It is also important to keep in mind that the expression "day of Yahweh"/"day of the Lord" can refer to several periods of time, both past and future. Examples of past “days of Yahweh” involve God's bringing judgment upon unrighteous nations through the instrumentality of other nations (such as the divine judgment of Egypt by means of Babylon). Examples of such historically fulfilled judgments can be found in the following verses: Amos 5:18, 20; Lam. 1:12; 2:1, 21-22; Ezek. 7:19; 13:5; 30:3; Zeph. 2:2-3; Jer. 46:10. Although involving localized national judgments, these past “days of the Lord” can, in general, be understood as foreshadowing and anticipating a yet-future era when God will decisively intervene in the affairs of this world to bring a final end to the misrule of mankind (as well as that of the unseen, wicked celestial beings by which mankind is unwittingly influenced), and establish his kingdom on the earth.
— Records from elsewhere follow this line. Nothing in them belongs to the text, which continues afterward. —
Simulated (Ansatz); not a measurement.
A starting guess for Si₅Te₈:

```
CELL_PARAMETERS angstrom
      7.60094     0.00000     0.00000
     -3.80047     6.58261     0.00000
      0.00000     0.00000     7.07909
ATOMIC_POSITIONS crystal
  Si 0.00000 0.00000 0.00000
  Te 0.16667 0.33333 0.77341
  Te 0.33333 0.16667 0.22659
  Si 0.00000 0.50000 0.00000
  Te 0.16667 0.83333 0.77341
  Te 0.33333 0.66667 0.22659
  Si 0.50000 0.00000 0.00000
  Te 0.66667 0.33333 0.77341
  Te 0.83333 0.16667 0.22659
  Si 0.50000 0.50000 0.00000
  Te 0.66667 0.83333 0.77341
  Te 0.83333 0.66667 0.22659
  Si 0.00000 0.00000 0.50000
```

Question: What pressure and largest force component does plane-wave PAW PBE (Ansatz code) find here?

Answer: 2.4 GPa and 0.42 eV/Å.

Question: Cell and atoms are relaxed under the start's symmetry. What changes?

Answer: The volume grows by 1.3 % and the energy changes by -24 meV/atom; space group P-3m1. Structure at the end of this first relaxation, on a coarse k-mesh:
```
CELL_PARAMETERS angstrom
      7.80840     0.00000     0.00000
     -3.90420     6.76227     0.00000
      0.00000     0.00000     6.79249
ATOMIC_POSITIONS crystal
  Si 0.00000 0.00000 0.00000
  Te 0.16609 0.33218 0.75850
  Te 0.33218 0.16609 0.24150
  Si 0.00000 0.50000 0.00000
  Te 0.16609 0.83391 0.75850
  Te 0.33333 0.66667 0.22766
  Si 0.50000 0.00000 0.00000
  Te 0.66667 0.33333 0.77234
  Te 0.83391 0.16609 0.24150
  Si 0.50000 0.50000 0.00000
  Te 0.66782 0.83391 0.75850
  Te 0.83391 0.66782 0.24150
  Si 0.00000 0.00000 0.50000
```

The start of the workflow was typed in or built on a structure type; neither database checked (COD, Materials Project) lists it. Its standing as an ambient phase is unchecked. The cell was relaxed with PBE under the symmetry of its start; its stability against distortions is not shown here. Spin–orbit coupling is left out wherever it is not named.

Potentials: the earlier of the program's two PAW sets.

The day of the Lord – in its broadest and most complete sense - is, therefore, not to be understood as a single, literal day. Rather, it will be an extended period of time (i.e., an epoch). In addition to what Peter wrote, we also find in Zechariah 14 that the day of the Lord will include not only the cataclysmic events with which this present eon will terminate, but also the next eon as well (we’ll return to this important passage from Zechariah a little later on). This future period of time will be characterized, first, by increasingly more devastating judgments/calamities on earth, which will make known to the inhabitants of the earth God’s power and sovereignty, as well as his disapproval of, and opposition to, sin and unbelief. This time is usually described as a period of distress, affliction and darkness (Joel 2:1-2; Amos 5:18-20; Zeph. 1:14-15). In short, the opening of the day of the Lord will be a period characterized by God’s “indignation” (or “wrath”). But what is God’s indignation?
Based on various passages in both the Hebrew and Greek scriptures, “indignation” (or “wrath”) is one of several words used by the authors of scripture (including, but not limited to, “anger” and “fury”) to refer to the just response of God to the disobedience and unbelief of his creatures, and which involves punishment inflicted, or retribution exacted, for wrongdoing. In other words, it is the response of God to sin and unbelief that involves “vengeance.” Paul makes this connection between God’s indignation and vengeance clear in Romans 12:19: “Being at peace with all mankind, you are not avenging yourselves, beloved, but be giving place to His indignation, for it is written, ‘Mine is vengeance! I will repay!’ the Lord is saying.”
We know that God’s indignation has been expressed in many ways in times past through various calamities and plagues on earth, both on a collective and an individual level. Such examples of God’s indignation being manifested against the wicked include the worldwide flood of Noah’s day (Gen. 6-8), the destruction of Sodom (Gen. 19), the ten plagues which preceded the exodus (Ex. 7-12; cf. Psalm 78:43-49), the destruction of Korah and his company (Num. 16), and the curses with which God threatened Israel for disobedience/breaking covenant (Deut. 28:15-68; 29:27-28). As with these and many other past times and events, the day of the Lord will (initially) be a time period during which God’s indignation is manifested against the inhabitants of the earth.
The “light” part of the day of the Lord will begin after Christ has returned and destroyed the enemies of God’s earthly people (Joel 3:17-21; Zech. 14:6-9), and will be the nature of the day of the Lord during the millennial reign of Christ (when, in fulfillment of the disciples’ question in Acts 1:6, the kingdom is finally restored to Israel). This positive and blessing-filled aspect of the day of the Lord is, of course, a subject of great importance; however, for the purpose of this study, we will be focusing on the aspect of the day of the Lord that will be characterized by “darkness” (calamity and affliction).
If John had in mind here the future period of time during which God will begin intervening in world affairs to judge the inhabitants of the earth and restore the kingdom to Israel, his wording makes much more sense. John would be saying that, by means of a vision (“in spirit”), he came to be in the future day of the Lord, and saw what was going to take place during this time. If this is so, then the implication is that this future “day” will include all of the prophesied events and judgments that John subsequently describes as leading up to Christ’s return (as well as the events taking place afterword, until the passing away of the present heaven and earth).